Thanks- yes I would be curious to hear thoughts on phasing out treats- he is very food focused so we use a lot.

This is a good plan.  At some point down the road you can gradually extinguish giving the treats.  What I would do is use another word in conjunction with the word TREAT and fade TREAT out leaving the second word as you extinguish the treats. For example you might use DOOR TREAT and gradually just DOOR.  I would wait until you have a solid success rate before decreasing the treats - first decreasing the number of treats, then not giving them every time, etc..

What a great idea, once he does this with a lot of consistently, I would try putting the leash on but not holding it. I would also stop going to the treat bucket, rather have some in your pocket so that he doesn't associate the bucket with the behavior so much. Then once he has all that down, stop leashing and have him sit beside you, then slow down how many cheerios but if he does a super good job like BG said give him a jackpot of a lot of cheerios. You just over time slow down how many treats, until you don't even have to treat every time. Like right now you're doing six plus treats from guests, so after a few days go 5 then 4 and so on.  If he has trouble moving up a step don't be afraid to back up, like you said consistency is the key. Great job. :). 

Great job!  We've been practicing door bell etiquette but it is coming slow to my pack.  With three dogs, nobody wants to be the "good" one when the others are barking or jumping. 

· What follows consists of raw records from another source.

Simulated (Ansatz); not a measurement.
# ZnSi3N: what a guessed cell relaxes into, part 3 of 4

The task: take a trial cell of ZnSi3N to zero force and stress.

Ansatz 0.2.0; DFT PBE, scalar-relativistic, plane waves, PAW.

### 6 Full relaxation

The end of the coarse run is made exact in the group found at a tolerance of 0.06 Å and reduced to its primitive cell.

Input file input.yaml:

Exactly my problem with three dogs. I have found having the guest cross their arms and look away from the dog works wonders. Willy especially is ticked and turns and walks the other way. I am always amazed by this. Who else has tried this method?

Mine are unfazed.  They are so into their own exuberance that they don't care if the recipient is happy about it.

I just posted on another thread that I use a gate. They are behind the gate on the other side of the room.  They can see our guest but the gate doesn't come down until they stop jumping around.  They are rewarded for their good behavior by getting to approach the guest calmly.

When we take Gordie out of the picture, our doodles are totally manageable, but when he is around...... nothing works other than leashing.

Glad you found something that works for you Jodi:)

Wow, that is great.  My doodles are 4 and 3 1/2 yrs old and it is total chaos when someone comes in.  I live alone and don't get much traffic so its so difficult to get my doodles in check.  This is one thing that I just cant break with my doods.  I'm glad you found a way to make this work - nice job !!!

Before I get all proud and mighty, I should have mentioned yesterday was the first day doing this!  But by the 6th doorbell ring or so he was getting it!  Today a snow storm but am going to insist on having my kids go in and out to ring that bell all day!  Ha- I do think that consistency and doing it every single day is the key - I'm sure I'm a long way away from this really working but at least it's a start- total pain to hook leash on him and bring him to door with me, but think only option for now- he is just to over stimulated and excited and wants to see who is at door- think I am going to try standing on leash instead of holding leash as when I hold leash he still seems to lunge up at people.  Will keep working on it- thanks all- feedback is great- really appreciate it.

It sounds like you've found something that works and even though it;s only been one day, it is amazing how smart these dogs are. So yes, consistency is the key with them. Even getting away with one jumping, barking episode, can put you back quite a bit. My two are made to sit at the door and I broke the jumping up on people a long time ago, so when I release them, it;s more of a sniffing frenzy. i do ask/warn the visitor that is what they will do and if it's not ok with them, I remove them from the area.
I don't use treats as much as I used to for training as my two are very receptive to smiles and petting and "Good girl/boy".
As for the practice of visitors turning and ignoring them, that has worked very well for me in breaking the jumping, and of course verbal command of "Down" or "Off". And then petting and good girl!

I did have one who was a flying dervish and would leap and fly onto visitors, knocking them down. I used a knee to the chest method one time and it worked like a charm. I am sure that it is not the preferred method by some, but it was to the point of her or a person feeling discomfort and since she was the cause of the issue, she got the receiving end of a knee. She no longer jumped and all I have to do now is walk my legs right in front of her when she even looks like she's thinking about jumping, and she settles down. Keep up the good work.